Who decides – and who pays?

The elections to the Bundestag are tied up in the rest of Europe almost with an expectation of salvation, as if on September 23 there will be presents laid out like on Christmas morning. This mood reflects two things: the significance that Germany, so economically dominant on the continent, has acquired; without Germany, nothing moves in Europe, which has been at a standstill in the past few weeks. And secondly, it reflects the public pressure for something to be done, a pressure that has once again been dammed up.

Four states are under the emergency trusteeship of the euro countries. One, Ireland, should get out from under it this year. Portugal and Spain are considered stabilised. Greece probably still needs help. This is known. Issue number two is the EU budget, which many states are peering at with great covetousness, and which has not yet been passed by the European Parliament. It involves a lot of money, and how it will be shared out, and it’s about the campaign that will soon be fought in Europe. There’s a whiff of noisy controversy.

The biggest desires, though, focus on Germany and the liquidation of the banks, and on the actual key question: how must the Eurozone be built so that the trouble does not repeat itself? That question goes to the heart of all politics: who decides, and who pays?

A German giant

Germany, which has a fundamental interest in the survival of the euro, should come up with a few ideas – about how future budgets in the eurozone will be harmonised and controlled, how social systems will be adapted and how state investments will be distributed. It will plainly have to deal with the key issue: whether these different states of Europe can ever develop remotely comparable competitiveness, or whether not transfer payments will be necessary – similar to the fiscal equalisation mechanism within Germany itself.

All this touches on issues of budgetary law, parliamentary oversight, the architecture of democracy in Europe. In the end, all this could lead to a revision of the constitution in Germany, including the referendum that would then be necessary. All Europe sees these problems and is staring spellbound at Germany. And Germany?

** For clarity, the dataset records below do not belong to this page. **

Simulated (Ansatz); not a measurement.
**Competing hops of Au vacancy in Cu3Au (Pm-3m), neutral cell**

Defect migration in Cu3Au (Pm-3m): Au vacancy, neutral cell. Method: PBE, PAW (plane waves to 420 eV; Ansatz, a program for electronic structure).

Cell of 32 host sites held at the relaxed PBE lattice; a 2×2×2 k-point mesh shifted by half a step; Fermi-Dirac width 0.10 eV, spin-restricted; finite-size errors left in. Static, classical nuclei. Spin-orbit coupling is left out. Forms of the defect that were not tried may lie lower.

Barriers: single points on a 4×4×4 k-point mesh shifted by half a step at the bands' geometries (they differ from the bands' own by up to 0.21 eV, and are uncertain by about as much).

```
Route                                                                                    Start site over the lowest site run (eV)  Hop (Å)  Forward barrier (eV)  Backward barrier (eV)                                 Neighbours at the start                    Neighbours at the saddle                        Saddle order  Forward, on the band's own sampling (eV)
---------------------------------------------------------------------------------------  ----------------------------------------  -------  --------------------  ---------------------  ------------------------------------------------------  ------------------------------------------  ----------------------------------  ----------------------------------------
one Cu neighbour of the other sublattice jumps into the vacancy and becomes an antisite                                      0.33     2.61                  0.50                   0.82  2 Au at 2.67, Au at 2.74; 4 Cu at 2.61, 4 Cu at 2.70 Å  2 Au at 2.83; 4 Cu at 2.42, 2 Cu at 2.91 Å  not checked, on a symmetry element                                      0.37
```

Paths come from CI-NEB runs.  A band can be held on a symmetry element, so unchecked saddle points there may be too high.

Germany is going to have a laid-back election, but on the day after the election, it is going to shove back those eagerly outstretched hands like slamming down a window on an autumn storm. No miracles are on their way and there will be no presents under any Christmas trees. Angela Merkel is probably not about to change her stripes, and the SPD is also showing no fresh zeal for all things euro. Nevertheless, a new pace of reform is expected and some are even awaiting a major deal. Germany may be making itself small in the election campaign, but from the outside, it remains a hulking giant. And this Gulliver will find it difficult to get out from under the shackles lying in wait for it.